Education Suffers on Both Sides of Divided Aleppo
War has cast its dark shadow over the education system in Aleppo for more than three years now. Learning has become difficult for children living on either side of the lines, in areas held by the regime and its opponents.
Shelling has destroyed many schools, and hundreds of teachers have fled the country.
An estimated 90,000 students in rebel-held parts of this divided city attend lessons as the planes circle and bombs fall. The schools have very few resources, and their teachers are unqualified volunteers. For lack of any alternative, the government curriculum is still used.
According to a survey carried out by the Assembly of Free Engineers in Aleppo, 77 schools in some 17 rebel-held neighbourhoods have been damaged by shelling. Another survey, this one carried out by the Free Aleppo Council’s department of education, suggests that over 40 per cent of all schools have been shelled by government forces.
In the Amro bin al-Ass school in Old Aleppo, children persevere with their lessons in spite of the lack of heating to fend off the biting cold.

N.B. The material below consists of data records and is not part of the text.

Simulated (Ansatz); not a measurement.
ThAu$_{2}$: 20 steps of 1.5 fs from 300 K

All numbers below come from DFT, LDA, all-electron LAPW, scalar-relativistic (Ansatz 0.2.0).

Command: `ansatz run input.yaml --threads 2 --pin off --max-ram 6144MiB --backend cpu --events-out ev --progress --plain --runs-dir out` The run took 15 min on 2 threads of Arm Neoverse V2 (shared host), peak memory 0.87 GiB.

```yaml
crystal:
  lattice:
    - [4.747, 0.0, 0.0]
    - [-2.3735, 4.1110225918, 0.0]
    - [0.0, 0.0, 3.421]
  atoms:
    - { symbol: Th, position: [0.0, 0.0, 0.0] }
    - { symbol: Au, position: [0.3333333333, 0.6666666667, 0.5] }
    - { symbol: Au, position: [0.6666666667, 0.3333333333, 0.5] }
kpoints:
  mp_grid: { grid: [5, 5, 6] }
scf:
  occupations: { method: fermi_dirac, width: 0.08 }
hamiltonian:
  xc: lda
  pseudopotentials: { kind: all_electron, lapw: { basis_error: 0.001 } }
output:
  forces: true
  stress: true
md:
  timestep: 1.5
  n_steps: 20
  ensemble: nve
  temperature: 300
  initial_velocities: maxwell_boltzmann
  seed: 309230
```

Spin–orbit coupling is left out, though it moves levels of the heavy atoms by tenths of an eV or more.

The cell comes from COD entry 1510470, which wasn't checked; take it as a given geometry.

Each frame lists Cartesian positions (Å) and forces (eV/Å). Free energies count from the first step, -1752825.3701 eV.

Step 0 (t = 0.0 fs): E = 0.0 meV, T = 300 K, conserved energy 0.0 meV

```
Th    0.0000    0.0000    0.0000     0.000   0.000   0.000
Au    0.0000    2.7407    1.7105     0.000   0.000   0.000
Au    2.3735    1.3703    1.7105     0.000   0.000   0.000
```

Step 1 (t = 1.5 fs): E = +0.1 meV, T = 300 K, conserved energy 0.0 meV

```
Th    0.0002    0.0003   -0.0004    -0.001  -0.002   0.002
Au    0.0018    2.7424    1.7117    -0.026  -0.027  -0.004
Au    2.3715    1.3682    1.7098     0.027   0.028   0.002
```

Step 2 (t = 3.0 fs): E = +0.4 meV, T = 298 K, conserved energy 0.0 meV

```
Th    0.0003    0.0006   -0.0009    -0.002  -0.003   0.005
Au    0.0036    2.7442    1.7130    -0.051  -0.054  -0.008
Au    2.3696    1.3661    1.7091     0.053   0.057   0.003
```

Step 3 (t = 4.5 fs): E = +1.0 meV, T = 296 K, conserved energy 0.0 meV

Ali, a teacher at the school, told Damascus Bureau about the challenges of working in a rebel-held area.
“We face a fundamental problem with the curriculum as we are still teaching the students a syllabus set by the regime, although we’ve eliminated the programme of nationalist education which brags about the regime’s imagined heroism, and couldn’t be further from the subject of Arab nationalism,” he said. “We also have a serious shortage of textbooks. For example, there are pupils at one school in the Mashhad neighbourhood who haven’t received any books yet, even though the academic year is nearly over. Obtaining books varies from one school to another.”
Teacher’s salaries are barely enough to get by on. But Ali views his work as a matter of integrity, as be believes education must continue despite the countless challenges.
The school principal, Mohammad Shabib, said that in the absence of formal financial support, most of the funding on offer comes with strings attached – religious and social ideologies.
Given the situation, Shabib says, “the results are quite acceptable given our modest means”.
“Last year, the results of the students applying for their secondary school certificates were quite good,” he added. “Even those who took their formal exams in regime-controlled areas got really good marks.”
Shabib lists the biggest challenges as the constant danger of barrel bombs dropped by government aircraft, the shortage of teaching materials for certain essential subjects like ninth-grade history, and the lack of specialist teachers. This last concern is a result of the meagre pay, which amounts to barely over one US dollar per lesson.
Shabib hopes that if schools gradually begin receiving financial support from the opposition administration’s education department, qualified teachers able to teach a more modern curriculum might return.
As for the pupils, their biggest wish is proper heating in the schools, especially for larger classrooms.
Some third-grade students told Damascus Bureau that they wished they received more encouragement from their teachers, because they had great ambitions for their futures. They also expressed hope officials would remember about heating, because they are terribly cold.
Um Mohammad waits at home for her children to arrive from school. Although she is afraid for them because of the barrel bombs, she believes going to school is better than sitting around at home, as it at least offers a basic level of education.
In regime-controlled areas, education officials have managed to rehouse most of the displaced people who have been sheltering in state schools in the city centre since the outbreak of the conflict. This has allowed lessons to resume.
According to one teacher called Jihad, educational standards in state schools are acceptable, as they have textbooks and a surplus of specialist teachers, even if a monthly salary is barely enough to last one week given the staggering inflation and the rising cost of electricity.
Private schools now exist in many Aleppo neighbourhoods like Firqan and Halab al-Jadida. They can hire teachers experienced in delivering the syllabus, and they appeal to both primary and secondary school pupils given the deterioration in state schooling.
Amjad, a secondary school pupil, says his local state school is unable to offer a well-rounded curriculum, and most teachers are unable to teach it properly. That spurred him to enrol at a private school despite the high tuition fees.
The ongoing battle for control of Aleppo has contributed to the decline of an educational system that was already struggling even before the conflict began, and that will see no improvement until the war ends.